I know, it's not even newsletter time. But we need to talk. Mostly, I need to talk.
Because I need to sleep.
Before you came along, I felt mildly apprehensive about the lack of sleep I knew I'd experience as a new parent. But I had no idea what you had in store for me. I like getting my 8 hours a night, but I can get by on less. Six is entirely passable. This was before I understood the vast difference between six hours of sleep in a row and six hours of sleep spread over eight or ten hours. Not all sleep is created equal, I guess.
My next terrible misconception is that things would get better after three months. They didn't. Like, at all. And when we finally decided to do sleep training at seven months, I seemed to have this expectation that since you went to sleep in 14 minutes the first night, you would take 13 minutes the second night, 12 minutes the third night, and so on until about 2 weeks later when you would just fall asleep mere seconds after I lay you, sweetly smiling, in the crib. And, you know, that you would just continue to do that every night (and nap) from then until you moved out. Yeah, NO.

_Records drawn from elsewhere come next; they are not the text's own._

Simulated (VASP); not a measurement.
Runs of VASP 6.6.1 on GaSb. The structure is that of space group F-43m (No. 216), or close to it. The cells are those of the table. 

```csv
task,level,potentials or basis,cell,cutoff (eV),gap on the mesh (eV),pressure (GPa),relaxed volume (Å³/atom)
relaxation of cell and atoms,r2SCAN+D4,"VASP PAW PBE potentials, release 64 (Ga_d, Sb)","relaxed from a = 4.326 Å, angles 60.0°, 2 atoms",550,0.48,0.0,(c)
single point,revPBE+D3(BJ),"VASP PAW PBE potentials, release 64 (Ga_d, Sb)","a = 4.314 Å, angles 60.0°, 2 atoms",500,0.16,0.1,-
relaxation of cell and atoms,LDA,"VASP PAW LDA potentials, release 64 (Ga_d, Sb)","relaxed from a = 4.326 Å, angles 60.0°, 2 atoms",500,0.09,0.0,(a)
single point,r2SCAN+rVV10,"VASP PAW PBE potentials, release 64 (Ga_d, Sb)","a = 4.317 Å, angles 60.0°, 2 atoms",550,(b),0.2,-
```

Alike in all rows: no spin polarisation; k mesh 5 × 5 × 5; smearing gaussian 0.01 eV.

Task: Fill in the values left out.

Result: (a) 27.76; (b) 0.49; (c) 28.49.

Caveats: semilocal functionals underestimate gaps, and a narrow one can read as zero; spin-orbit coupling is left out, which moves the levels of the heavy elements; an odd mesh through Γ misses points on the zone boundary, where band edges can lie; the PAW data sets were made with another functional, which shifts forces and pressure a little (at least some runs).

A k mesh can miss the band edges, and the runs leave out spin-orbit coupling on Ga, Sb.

So now you are 8.5 months old, very active and intelligent, and we are back at square one with your sleep. The fact that you can now pull to standing means that you are no longer safe to just "cry it out" in your crib, since the ability to stand brings the likelihood of falling, and since you haven't figured out that you need to lie down to go to sleep. Nor have you figured out how to get down from a standing position, since we're on the subject, so even if you were ready to lie down, you couldn't. This means our nighttime and naptime routine now includes the following:
- I lay you in your crib
- You stand up in your crib
- I pick you up and lay you down again
- You stand up again, with increasing agitation
Repeat, repeat, repeat, until you are hysterical and cannot possibly hope to sleep. What are you gaining from this experience?
I'd be perfectly happy to give up on the nap altogether, since you seem so opposed to it, but this doesn't please you either. Instead, you become the Whiniest Babe in All The Land, determined to destroy my will to live with your endless whimpering. WHAT DO YOU WANT? You don't want to nurse, you don't want to play, you don't want to cuddle, you don't want to sleep ... is whining just an end in itself for you? Because if so, we may need to review our Parent-Child Contract. And our tenancy agreement. Soundproofing, for example, may be in order.
Yesterday I thought the problem might be teething, so I even broke down and gave you Tylenol before your nap. Made no difference. It took over 90 minutes to get you to go to sleep. And then you slept for an HOUR. Gwen, this is not a good situation for either of us. You need your sleep (you really do!), and I need time to myself. I count on your naps to allow me to get some housework done, as well as having a shred of personal time. Having that time is what allows me to regroup and continue to take care of you when you're awake. Just as you are not in a good mood when you give up sleep, I am not in a good mood when I give up that time. It really works better for both of us if we spend that time apart, both refueling in our own ways.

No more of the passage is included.